WOW... and doing so with purest of voices!
The recipe is so easy:-)... extra-heavy, extra-long pillar - like Neumann's studio arm wisely used to do - stainless steel housing to give balance and authority to sound and premium bearings (all ABEC 7, Made in Japan) for liquidness of movement on vertical and lateral axis and 16 inches-long alumium arm-wand for harshness-free, smooth and natural sound.
"The Peak" 12 inches arm on Fidelity Research B-60 VTA-mount and bronze arm-base, with Lumiere DST, TTWeight peripheral-ring and Garrardzilla.
Cabling is pure, hand-twisted vintage Litz from cartridge female receptacle to Eichmann's tellurium-copper RCAs to MC-transformer/preamplifier... an integralist choice, but - as I realized these days - THE only way to really preserve the so fragile, delicate, tiny phono signal.
Indeed... yet without forgetting mass-adding...
On the pixes, you see a (temporary) spare O-Ringed bronze rear arm-weight I made some years ago for my beloved Schick's arm, following Joseph Esmilla's wisdom... in few days I'll have ready a bespoke Panzerholz's weight for my 'The Peak'... but already thinking about a 'The Teak Peak"':-)
The sound with Lumiere DST is - plainly said - THE VERY BEST I ever experienced in my system from analog gears, period.
Will also wait with interest for James Grant's Siggwan's arrival from New Zealand, in the next months...

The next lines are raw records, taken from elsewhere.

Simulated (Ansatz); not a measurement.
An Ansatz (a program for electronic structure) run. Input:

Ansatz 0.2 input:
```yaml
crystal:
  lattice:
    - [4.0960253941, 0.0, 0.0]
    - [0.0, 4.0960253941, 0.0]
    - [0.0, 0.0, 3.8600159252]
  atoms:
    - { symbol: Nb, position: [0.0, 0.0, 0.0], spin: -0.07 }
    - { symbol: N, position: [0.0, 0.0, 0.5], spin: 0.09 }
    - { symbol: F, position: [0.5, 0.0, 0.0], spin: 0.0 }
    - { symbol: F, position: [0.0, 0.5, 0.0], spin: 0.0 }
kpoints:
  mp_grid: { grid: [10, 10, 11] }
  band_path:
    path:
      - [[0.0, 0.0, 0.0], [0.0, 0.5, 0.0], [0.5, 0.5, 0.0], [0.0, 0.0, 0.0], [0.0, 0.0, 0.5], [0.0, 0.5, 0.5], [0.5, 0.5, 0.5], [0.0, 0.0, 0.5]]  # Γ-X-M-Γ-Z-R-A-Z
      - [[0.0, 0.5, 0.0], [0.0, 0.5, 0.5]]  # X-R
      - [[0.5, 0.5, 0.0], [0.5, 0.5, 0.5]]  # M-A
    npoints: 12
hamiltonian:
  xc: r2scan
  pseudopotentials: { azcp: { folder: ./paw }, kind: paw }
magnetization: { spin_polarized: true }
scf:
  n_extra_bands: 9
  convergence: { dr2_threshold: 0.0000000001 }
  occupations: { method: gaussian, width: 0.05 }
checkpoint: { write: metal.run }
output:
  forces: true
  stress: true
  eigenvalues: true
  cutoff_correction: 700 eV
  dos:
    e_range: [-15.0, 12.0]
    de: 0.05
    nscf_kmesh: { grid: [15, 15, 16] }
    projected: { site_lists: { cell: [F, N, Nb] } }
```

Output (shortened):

For the moment, YES, I've to push myself to turn off my Garradzilla and music system... I risk to spend in my studio hours and hours and hours... just to check - again and again - this and that disc... if it's true and real what I'm hearing, in awe!
I'm in love, folks... at the (very) peak of my love for music.
Wow... good to see the "Garrardzilla" up and playing in all its glory! Nice arm too.